2006, Crown, 362 pages
The Audacity of Hope

People from the freedom movement wonder what the Barack Obama phenomenon is about, as do naturally curious regular citizens on all strands of the political spectrum. 

Most of us are aware of Obama's oratorical skills.  He galvanized many Americans at the 2004 Democratic Nominating Convention with phrases like:

People don't expect government to solve all their problems.
  But they sense, deep in their bones, that with just a slight
  change in priorities, we can make sure that every child in
  America has a decent shot at life, and that the doors of
  opportunity remain open to all.


Anyone watching that stirring speech can appreciate how the man has the aura to capture the imagination of voters from all walks of life.  Many say American politics hasn't seen such excitement, especially on college campuses and in high schools, since Kennedy ran for president in 1960.

The Queen of Demean, Ann Coulter now in self-destruct mode —whose every other sentence these days accuses someone of being gay—claims Obama's speeches sound like Hallmark greeting cards.  But political speeches are necessarily rife with platitudes.  How about this one:

Extremism in the defense of liberty is no vice; moderation in the pursuit of justice is no virtue.
— Barry Goldwater, 1964

Now that's a greeting card with a kick! 

Back to Barack.  Forget about speeches. 
The man can write:

"It's not simply that a gap exists between our professed ideals as a nation and the reality we witness every day.  In one form or another, that gap has existed since America's birth....

"No, what's troubling is the gap between the magnitude of our challenges and the smallness of our politics—the ease with which we are distracted by the petty and the trivial, our chronic avoidance of rough decisions, our seeming inability to build a working consensus to tackle any big problem."

Barack can transport his readers into the realm of BIG THAWGHTS, ideas we all have but often lack the words for.  His writing shows an independent, broadly conscious mind at work accompanied by an unpretentious depth of feeling for his country and its people... and everyone else.

He's a natural. 

So what about Obama's positions and the details?  Here's my ranking (please understand I'm grading on a curve. The Bushoviks get an F- in each category and Ron Paul, my favorite presidential candidate, would receive an A+ in each category, with the exception of a potential major downgrade on civil liberties because of his anti-choice predilections):

Foreign policy: B
Civil liberties: B
Economics: C to D

Please read the final chapters for confirmation he knows what he's about in foreign affairs.  He would insist on having an actual, worked out, consistent foreign policy.  

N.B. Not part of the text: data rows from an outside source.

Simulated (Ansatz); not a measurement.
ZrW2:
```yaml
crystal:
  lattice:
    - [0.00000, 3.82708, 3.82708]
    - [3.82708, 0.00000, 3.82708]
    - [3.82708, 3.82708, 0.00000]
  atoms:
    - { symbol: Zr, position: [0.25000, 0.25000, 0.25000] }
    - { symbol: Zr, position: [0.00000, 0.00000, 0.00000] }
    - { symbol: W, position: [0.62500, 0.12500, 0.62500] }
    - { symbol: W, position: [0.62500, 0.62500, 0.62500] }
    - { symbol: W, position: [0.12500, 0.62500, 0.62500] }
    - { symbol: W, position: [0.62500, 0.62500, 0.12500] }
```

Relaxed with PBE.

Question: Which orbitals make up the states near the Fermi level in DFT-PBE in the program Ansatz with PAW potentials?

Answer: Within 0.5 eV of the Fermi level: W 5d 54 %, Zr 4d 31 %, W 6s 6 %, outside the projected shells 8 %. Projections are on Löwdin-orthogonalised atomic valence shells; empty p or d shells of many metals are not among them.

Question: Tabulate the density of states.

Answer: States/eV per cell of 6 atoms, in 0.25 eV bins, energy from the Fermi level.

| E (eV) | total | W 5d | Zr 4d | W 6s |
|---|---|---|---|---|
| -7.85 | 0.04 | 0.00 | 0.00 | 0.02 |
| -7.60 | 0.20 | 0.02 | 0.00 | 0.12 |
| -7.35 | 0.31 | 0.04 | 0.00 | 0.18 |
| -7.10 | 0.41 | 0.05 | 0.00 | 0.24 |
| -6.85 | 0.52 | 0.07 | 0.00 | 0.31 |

On civil liberties I feel he's going to be good; he taught constitutional law, and I cannot see him standing in the way of the cascading drug freedom (i.e. freedom) movements.

The major fly in the ointment is economics, in which he persists in the liberal worldview that government can do good things there, i.e. aside from getting out of the way.  Still, I do not sense in him the Hillaryesque-liberal arrogance of what Thomas Sowell calls "The Conceit of the Anointed." 

For example, I feel it might be possible to convince Obama that Minimum Wage is, as Walter Williams says, the "black teenager unemployment" act.  Hillary and 97% of other Democrats are arrogantly impervious to reason along these lines.

So the jury is out on economics.

Finally, he doesn't explicitly take on the power-elite, but as a fundamentally honest man, he represents a huge threat to them.  Until the Pathocracy[1] is overturned I think he will be the target of its assassination, either character or literal.  I wish it weren't so, but I feel that malignancy goes very, very deep.

A good book worth reading.  Bama-Bama Obama is not perfect but he's the real deal.  And yes I believe his presidency would provide a much-needed ray of hope.



Someone—please refer to this link from Carolyn Baker about Andrew M. Lobaczewski's book, Political Ponerology—has come up with a study of evil (ponerology) and a term for "a small pathological minority taking over a society of normal people:" pathocracy.

The editor of Political Ponerology, Laura Knight-Jadczyk, in her footnotes names Karl Rove, Dick Cheney, and Donald Rumsfeld, under the intellectual sway of Leo Strauss, as linchpins in America’s twenty-first century pathocracy.  I'm using the initial capital "Pathocracy" to mean the power-elite, from the beginning of the 20th century through now, and their operational minions.